Dallas ISD bond package proposal
Why some board members, parents are saying ‘No’ to Prop. 1
KENYATTA GIDDINGS | 11/2/2015, 9:33 a.m.
The Dallas Examiner
The faint, unpleasant aroma of the Trinity River filled the air as District 6 parents gathered at Kimball High School on Oct. 21, one of 12 meetings held across the city to discuss concerns about how the proposed $1.6 billion Dallas ISD 2015 Bond Package would impact all nine districts.
The proposal is based on the recommendations of a task force composed of Dallas ISD staff, school administrators and community members, along with commissioned facility assessment reports. The greatest percent of the bond would go toward building and replacing schools and classrooms. The proposal will add or replace nine schools in Districts 1, 3, 4, 5, 7 and 9 – four of which will be in District 5.
Community leaders have become increasingly vocal about their concerns about the distribution of funds.
“I’m pushing that the bond proposal doesn’t pass and we go back to ensure all the children have the same access,” District 6 Trustee Joyce Foreman said. “Where [DISD Board of Trustees president] Eric Cowan’s daughter goes to school was indexed by the Parsons report as ‘good.’ A few parents went over there with one administrator and now they’re getting a new building. That’s not fair. We have all these other schools rated bad but because of the politics, they see change. It’s not fair to the kids.”
The bond package will also include adding new classrooms to 19 schools in every district, with the exception of District 8.

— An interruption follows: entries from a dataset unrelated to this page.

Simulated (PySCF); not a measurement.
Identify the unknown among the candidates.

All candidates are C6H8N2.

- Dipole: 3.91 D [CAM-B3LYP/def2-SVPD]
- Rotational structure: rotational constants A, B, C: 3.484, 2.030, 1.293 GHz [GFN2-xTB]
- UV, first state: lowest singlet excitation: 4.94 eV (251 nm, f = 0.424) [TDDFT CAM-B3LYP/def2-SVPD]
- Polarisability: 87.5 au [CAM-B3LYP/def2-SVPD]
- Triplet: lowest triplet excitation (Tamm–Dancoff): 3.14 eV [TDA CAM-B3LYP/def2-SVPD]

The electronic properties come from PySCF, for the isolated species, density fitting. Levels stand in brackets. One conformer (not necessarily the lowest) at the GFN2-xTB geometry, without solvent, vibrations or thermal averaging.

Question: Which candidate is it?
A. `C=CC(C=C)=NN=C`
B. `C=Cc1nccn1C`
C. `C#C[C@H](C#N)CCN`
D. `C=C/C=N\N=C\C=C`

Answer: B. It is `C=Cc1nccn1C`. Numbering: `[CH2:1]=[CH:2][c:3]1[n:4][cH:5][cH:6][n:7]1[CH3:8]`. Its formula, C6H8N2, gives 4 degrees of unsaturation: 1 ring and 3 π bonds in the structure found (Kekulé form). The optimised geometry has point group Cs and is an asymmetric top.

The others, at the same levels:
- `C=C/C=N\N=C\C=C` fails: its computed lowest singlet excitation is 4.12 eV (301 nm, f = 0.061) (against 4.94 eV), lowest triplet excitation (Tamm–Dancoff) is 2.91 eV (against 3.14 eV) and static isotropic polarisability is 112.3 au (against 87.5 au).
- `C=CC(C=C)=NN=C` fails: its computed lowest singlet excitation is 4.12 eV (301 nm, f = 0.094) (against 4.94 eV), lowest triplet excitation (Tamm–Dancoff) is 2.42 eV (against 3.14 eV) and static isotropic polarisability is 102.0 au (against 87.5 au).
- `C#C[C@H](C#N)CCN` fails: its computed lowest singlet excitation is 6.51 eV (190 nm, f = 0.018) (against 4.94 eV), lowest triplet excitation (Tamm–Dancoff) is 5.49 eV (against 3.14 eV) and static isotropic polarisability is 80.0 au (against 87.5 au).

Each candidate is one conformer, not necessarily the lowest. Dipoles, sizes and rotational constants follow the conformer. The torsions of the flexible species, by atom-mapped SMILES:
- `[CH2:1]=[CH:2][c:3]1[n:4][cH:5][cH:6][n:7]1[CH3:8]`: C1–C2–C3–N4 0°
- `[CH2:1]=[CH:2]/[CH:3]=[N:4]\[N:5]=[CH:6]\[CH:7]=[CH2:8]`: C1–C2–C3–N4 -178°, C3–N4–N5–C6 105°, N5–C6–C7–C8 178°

Southern district schools, District 5, 6 and 7 would receive an additional 68 classrooms. District 6 receiving the lowest with only four added classrooms. East Dallas schools, District 4 and District 9, would add 58 classrooms. While North Dallas districts would add 150 new classrooms.
A smaller percentage would be used to construct or repurpose schools for new programs such as early childhood schools and career technology programs.
Other improvements would include HVAC, roofing, plumbing, etc.
“We need more time to make sure there’s equity within the bond package,” said Foreman, who has served as trustee for about a year and a half. “My district has more charter schools than anywhere else in DISD. Those charter schools are there because DISD is not taking care of the kids.”
Skeptical community member were also overwhelmingly critical of Dallas ISD’s plans for the bond package.
“I’ve been observing bonds for many years, and this is the first one that doesn’t have it together,” said Shirley Daniels, a 43-year advocate of the district and mother of eight Kimball graduates. “Every meeting they’ve added and taken away, and they don’t have minutes for us to view.”
A lack of transparency was a common complaint of the meeting. Clouded language, conflicted messaging and an unstable breakdown of the tax rate, which is not expected to increase according to Dallas ISD, were all areas of crossed wires.
“There’s no transparency with this bond,” said Christopher Edwards, a father with children at District 6 schools. “It’s been shoved down our throats and we’re supposed to just sign off on it. Don’t let this be a rush job. There are still issues from the 2008 bond that haven’t been addressed.”
Vague terminology isn’t helping the district earn trust with District 6 parents or their trustee. During the meeting, Daniels highlighted that when Dallas ISD speaks of improving Southern Dallas, they often keep those efforts east of I-35, leaving schools in the west with little help. Politics and snubs of the past are now being reignited, as community members fear old patterns will come to fruition.
Early voting on the bond began on Oct. 19 and will continue through Friday. Election Day is Nov. 3.